The United States shall guarantee to every State in this Union a Republican Form of Government, and shall protect each of them against Invasion; and on Application of the Legislature, or of the Executive (when the Legislature cannot be convened), against domestic Violence.” -- Emphasis mine, Ibid.

An Abraham Lincoln Conservative” would be the appropriate view of Rick Santorum. He at least mentally suspended the Constitution in making his statements of the Federal Government's role in relation to the States after admitting Conservatives view the roles in a very specific way, which would indicate, a very Constitutional way. Santorum's explanation of the roles, to end with, “...the federal government has to step in and do something...,” is the epitome of the very role that the Obama administration is already playing out in pursuing Joe Arpaio, the State of Arizona, and others for making an effort to enforce America's immigration laws, let alone the recent contraception issue in Texas. Of course I have to assume Lawyer Rick Santorum knows the Constitution, and was hoping candidate Rick Santorum knew it other than in the lawyerly terms described above.

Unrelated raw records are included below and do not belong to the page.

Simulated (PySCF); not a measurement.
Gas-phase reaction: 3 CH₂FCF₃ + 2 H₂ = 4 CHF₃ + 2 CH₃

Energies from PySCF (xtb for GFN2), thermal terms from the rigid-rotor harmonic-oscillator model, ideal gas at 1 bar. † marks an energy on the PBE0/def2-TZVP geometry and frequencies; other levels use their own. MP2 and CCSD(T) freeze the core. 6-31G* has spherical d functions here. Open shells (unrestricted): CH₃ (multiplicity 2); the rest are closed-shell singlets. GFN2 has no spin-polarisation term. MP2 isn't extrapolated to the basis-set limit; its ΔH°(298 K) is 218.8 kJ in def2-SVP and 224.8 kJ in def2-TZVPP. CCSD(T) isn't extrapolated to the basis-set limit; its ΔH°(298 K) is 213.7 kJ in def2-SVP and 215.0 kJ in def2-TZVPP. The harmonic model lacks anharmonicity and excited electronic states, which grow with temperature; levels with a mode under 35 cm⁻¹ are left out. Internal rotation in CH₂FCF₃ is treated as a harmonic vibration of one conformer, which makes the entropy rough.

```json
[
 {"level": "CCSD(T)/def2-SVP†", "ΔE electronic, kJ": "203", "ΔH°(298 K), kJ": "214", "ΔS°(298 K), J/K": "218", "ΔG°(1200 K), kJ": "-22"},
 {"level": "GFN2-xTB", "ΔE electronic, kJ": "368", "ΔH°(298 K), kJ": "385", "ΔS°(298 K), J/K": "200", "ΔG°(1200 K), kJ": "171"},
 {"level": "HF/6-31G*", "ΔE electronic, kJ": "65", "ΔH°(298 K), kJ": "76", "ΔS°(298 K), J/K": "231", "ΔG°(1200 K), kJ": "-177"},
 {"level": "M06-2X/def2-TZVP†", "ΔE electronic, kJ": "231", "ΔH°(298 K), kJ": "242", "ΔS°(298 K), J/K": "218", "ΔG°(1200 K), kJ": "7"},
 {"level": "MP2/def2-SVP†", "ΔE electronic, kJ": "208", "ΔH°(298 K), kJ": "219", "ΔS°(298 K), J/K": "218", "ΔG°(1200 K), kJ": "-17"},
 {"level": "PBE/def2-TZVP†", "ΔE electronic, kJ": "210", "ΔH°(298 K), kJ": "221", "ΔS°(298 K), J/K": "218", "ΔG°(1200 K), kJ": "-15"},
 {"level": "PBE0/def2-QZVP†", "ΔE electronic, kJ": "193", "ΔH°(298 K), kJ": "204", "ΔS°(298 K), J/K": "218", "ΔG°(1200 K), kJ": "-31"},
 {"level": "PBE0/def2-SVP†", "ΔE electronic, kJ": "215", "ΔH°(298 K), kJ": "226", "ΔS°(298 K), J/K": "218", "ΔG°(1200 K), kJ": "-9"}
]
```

What must be mentioned, as it is ignored by lawyers and ourselves as well (per our Progressive NEA educations), is that the Civil Rights Act of 1964 is the result of Abraham Lincoln choosing to favor one faction over another, a power play provoked by the stubbornness of the Southern States and what they legally recognized as their People. This brings us to have to answer from Our Founders if what the South did from the inception of this nation through to the Civil Rights Act is a rightful assertion of their rights under the Constitution. Keep in mind our NEA educations never mention how one of the Civil War's actual “achievements” was the diminishing of States' Rights by the National Government dividing them, and resulting in the Civil War being also viewed as heinous D.C. encroachment on the Peoples' unalienable Rights, in no less way than the Civil Rights Act of 1964:

I assume this position here as it respects the first, reserving the proofs for another place. The federal and State governments are in fact but different agents and trustees of the people, constituted with different powers, and designed for different purposes. The adversaries of the Constitution seem to have lost sight of the people altogether in their reasonings on this subject; and to have viewed these different establishments, not only as mutual rivals and enemies, but as uncontrolled by any common superior in their efforts to usurp the authorities of each other. These gentlemen must here be reminded of their error. They must be told that the ultimate authority, wherever the derivative may be found, resides in the people alone, and that it will not depend merely on the comparative ambition or address of the different governments, whether either, or which of them, will be able to enlarge its sphere of jurisdiction at the expense of the other. Truth, no less than decency, requires that the event in every case should be supposed to depend on the sentiments and sanction of their common constituents. Many considerations, besides those suggested on a former occasion, seem to place it beyond doubt that the first and most natural attachment of the people will be to the governments of their respective States....”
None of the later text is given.